Dplyr-style Chainable Graph Operations

Overview

Py3plex provides a dplyr-style, fluent method-chaining interface for working with nodes and edges in multilayer networks. This API is inspired by R’s dplyr package and provides verbs like filter, select, mutate, arrange, group_by, and summarise.

The API enables you to express complex data manipulations as readable chains of operations:

from py3plex.graph_ops import nodes, edges
import numpy as np

df = (
    nodes(multinet, layers=["ppi"])
    .filter(lambda n: n["degree"] > 10)
    .mutate(k=lambda n: n["degree"] / (n["weight"] + 1))
    .group_by("layer")
    .summarise(avg_degree=("degree", np.mean))
    .to_pandas()
)

The graph_ops module is particularly useful for:

  • Fluent data manipulation: Chain operations naturally without intermediate variables

  • Aggregation and summarization: Group data and compute statistics

  • Integration with pandas: Export results directly to DataFrames

  • Filtering and transformation: Apply complex logic to nodes and edges

Key Concepts

NodeFrame and EdgeFrame

The two main “frame” types wrap collections of nodes or edges:

  • NodeFrame: A chainable view over a collection of nodes

  • EdgeFrame: A chainable view over a collection of edges

Both wrap:

  • A reference to the underlying py3plex graph object (multinet)

  • A current selection of nodes or edges (as a list of dicts)

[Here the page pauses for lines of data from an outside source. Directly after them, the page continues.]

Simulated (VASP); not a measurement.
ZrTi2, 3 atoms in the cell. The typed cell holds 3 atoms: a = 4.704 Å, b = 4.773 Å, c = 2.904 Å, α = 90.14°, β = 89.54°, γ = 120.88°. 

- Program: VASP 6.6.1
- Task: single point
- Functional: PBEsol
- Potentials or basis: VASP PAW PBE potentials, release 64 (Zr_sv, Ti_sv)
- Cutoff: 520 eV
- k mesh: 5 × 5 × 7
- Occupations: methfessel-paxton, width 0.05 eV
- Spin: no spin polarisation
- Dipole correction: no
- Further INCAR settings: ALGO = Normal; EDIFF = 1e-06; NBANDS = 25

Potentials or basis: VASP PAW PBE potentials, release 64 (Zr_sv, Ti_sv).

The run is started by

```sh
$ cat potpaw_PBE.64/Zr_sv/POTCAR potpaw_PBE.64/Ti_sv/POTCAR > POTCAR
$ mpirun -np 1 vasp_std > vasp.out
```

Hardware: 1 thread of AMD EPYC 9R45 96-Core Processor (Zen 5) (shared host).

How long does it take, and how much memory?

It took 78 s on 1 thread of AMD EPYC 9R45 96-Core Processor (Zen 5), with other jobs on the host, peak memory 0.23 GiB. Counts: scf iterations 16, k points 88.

All verbs return a new NodeFrame/EdgeFrame, enabling method chaining.

Top-level Helpers

Use the nodes() and edges() functions to create frames:

from py3plex.graph_ops import nodes, edges

# Get all nodes from the network
node_frame = nodes(multinet)

# Get nodes from specific layers
node_frame = nodes(multinet, layers=["layer1", "layer2"])

# Get all edges
edge_frame = edges(multinet)

# Get edges from specific layers
edge_frame = edges(multinet, layers=["ppi"])

Quick Start Example

Here’s a complete working example:

from py3plex.core import multinet
from py3plex.graph_ops import nodes, edges
import numpy as np

# Create a multilayer network
network = multinet.multi_layer_network(directed=False)

# Add nodes
network.add_nodes([
    {'source': 'A', 'type': 'layer1'},
    {'source': 'B', 'type': 'layer1'},
    {'source': 'C', 'type': 'layer1'},
    {'source': 'D', 'type': 'layer1'},
    {'source': 'A', 'type': 'layer2'},
    {'source': 'B', 'type': 'layer2'},
])

# Add edges
network.add_edges([
    {'source': 'A', 'target': 'B', 'source_type': 'layer1', 'target_type': 'layer1', 'weight': 1.0},
    {'source': 'B', 'target': 'C', 'source_type': 'layer1', 'target_type': 'layer1', 'weight': 2.0},
    {'source': 'C', 'target': 'D', 'source_type': 'layer1', 'target_type': 'layer1', 'weight': 3.0},
    {'source': 'A', 'target': 'B', 'source_type': 'layer2', 'target_type': 'layer2', 'weight': 0.5},
])

# Example 1: Filter + mutate + to_pandas
df = (
    nodes(network, layers=["layer1"])
    .filter(lambda n: n["degree"] > 1)
    .mutate(k=lambda n: n["degree"] / (n.get("weight", 1) + 1))
    .to_pandas()
)
print(df)

# Example 2: Grouping and summarising
df_summary = (
    nodes(network)
    .group_by("layer")
    .summarise(
        avg_degree=("degree", np.mean),
        n=("id", len),
    )
    .arrange("avg_degree", reverse=True)
    .to_pandas()
)
print(df_summary)

# Example 3: Edges
df_edges = (
    edges(network, layers=["layer1"])
    .filter(lambda e: e.get("weight", 0) > 1.5)
    .head(10)
    .to_pandas()
)
print(df_edges)

Verb Reference

Filter

Filter nodes/edges using a predicate function:

# Using a lambda predicate
result = nodes(network).filter(lambda n: n["degree"] > 5)

# Filter edges by weight
result = edges(network).filter(lambda e: e.get("weight", 0) > 0.8)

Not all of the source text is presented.